The Alliance of Change for Progress (AMP) won 49.6 per cent of the vote and 34 out of 65 seats. Outgoing Fretilin Prime Minister Alkatiri won 34.2 per cent. The latest election sought to end months of political and constitutional deadlock.

Dili (AsiaNews/Agencies) – An East Timor opposition coalition, including a party led by independence hero Xanana Gusmao, won a majority of the seats in parliament in the 12 May election, East Timor’s Court of Appeal announced yesterday.

The election was held to end a political and constitutional deadlock that had lasted months after no one had emerged with a majority in the previous poll.

Because of the impasse, President Francisco Guterres had dissolved the Legislative Assembly and the minority government of Prime Minister Mari Alkatiri.

The Alliance of Change for Progress (AMP) won 49.6 per cent of the votes, the court said. The AMP, a coalition of Gusmao’s National Congress for Timorese Reconstruction (CNRT) and two other parties, secured 34 of the 65 seats in parliament.

The Fretilin party of outgoing Prime Minister Alkatiri won 34.2 per cent of votes. The party had protested about alleged irregularities during the vote, but the appeal court rejected the complaint.

Despite his victory, it is still unclear whether Gusmao will become prime minister.

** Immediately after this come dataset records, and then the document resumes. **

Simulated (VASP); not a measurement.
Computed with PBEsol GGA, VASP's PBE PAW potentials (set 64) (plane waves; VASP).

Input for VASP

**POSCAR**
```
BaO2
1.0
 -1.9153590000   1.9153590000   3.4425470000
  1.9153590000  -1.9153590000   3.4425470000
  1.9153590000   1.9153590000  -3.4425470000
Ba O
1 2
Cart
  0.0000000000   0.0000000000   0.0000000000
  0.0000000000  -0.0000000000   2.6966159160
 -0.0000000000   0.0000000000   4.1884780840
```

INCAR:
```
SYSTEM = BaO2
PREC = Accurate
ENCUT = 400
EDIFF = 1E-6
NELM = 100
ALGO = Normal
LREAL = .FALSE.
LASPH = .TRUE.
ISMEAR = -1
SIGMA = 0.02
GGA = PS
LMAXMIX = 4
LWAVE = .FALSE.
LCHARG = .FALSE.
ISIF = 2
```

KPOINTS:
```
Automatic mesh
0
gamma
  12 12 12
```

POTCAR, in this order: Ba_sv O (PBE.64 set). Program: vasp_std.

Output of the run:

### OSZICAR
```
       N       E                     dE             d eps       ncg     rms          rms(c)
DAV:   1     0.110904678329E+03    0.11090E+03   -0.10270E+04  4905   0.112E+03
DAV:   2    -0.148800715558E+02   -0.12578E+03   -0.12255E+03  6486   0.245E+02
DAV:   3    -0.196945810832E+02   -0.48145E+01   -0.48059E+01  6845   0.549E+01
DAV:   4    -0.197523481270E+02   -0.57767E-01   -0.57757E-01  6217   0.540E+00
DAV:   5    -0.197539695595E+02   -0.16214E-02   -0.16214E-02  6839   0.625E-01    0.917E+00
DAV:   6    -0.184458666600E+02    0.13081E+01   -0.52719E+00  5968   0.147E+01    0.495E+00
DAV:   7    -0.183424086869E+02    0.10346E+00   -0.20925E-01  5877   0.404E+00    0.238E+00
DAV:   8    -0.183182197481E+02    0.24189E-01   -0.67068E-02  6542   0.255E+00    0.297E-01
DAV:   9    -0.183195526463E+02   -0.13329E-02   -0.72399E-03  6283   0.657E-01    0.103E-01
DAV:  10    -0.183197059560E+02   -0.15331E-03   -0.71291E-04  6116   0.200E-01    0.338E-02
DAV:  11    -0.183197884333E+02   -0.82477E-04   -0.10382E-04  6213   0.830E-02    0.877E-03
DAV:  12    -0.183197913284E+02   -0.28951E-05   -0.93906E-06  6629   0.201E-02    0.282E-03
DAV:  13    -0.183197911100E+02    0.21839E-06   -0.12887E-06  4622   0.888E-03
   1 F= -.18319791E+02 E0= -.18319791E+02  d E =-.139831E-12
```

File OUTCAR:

The election campaign was marred by sporadic violence, though East Timor has been largely peaceful in recent years following recurrent bouts of political instability that it suffered since independence from Indonesia in 2002.

Since then, the Asian nation with the highest percentage of Catholics (97% of the population) has struggled to alleviate widespread poverty, eliminate corruption and develop its rich oil and gas resources.

The energy sector accounted for approximately 60 per cent of GDP in 2014 and over 90 per cent of government revenue.

Over the past ten years, government policies have focused mainly on infrastructure projects and a declining oil fund to revive the economy.

However, the nation has made little progress in the fight against poverty in rural areas, where almost 70 per cent of the population live.

Candidates in the election had campaigned on promises to develop education and healthcare and boost agriculture and tourism in the country.

A recent UN survey found that about half of the citizens live below the extreme poverty line, set at US $ 1.90 a day, and 50 per cent of children under five suffer from physical and mental growth problems due to malnutrition.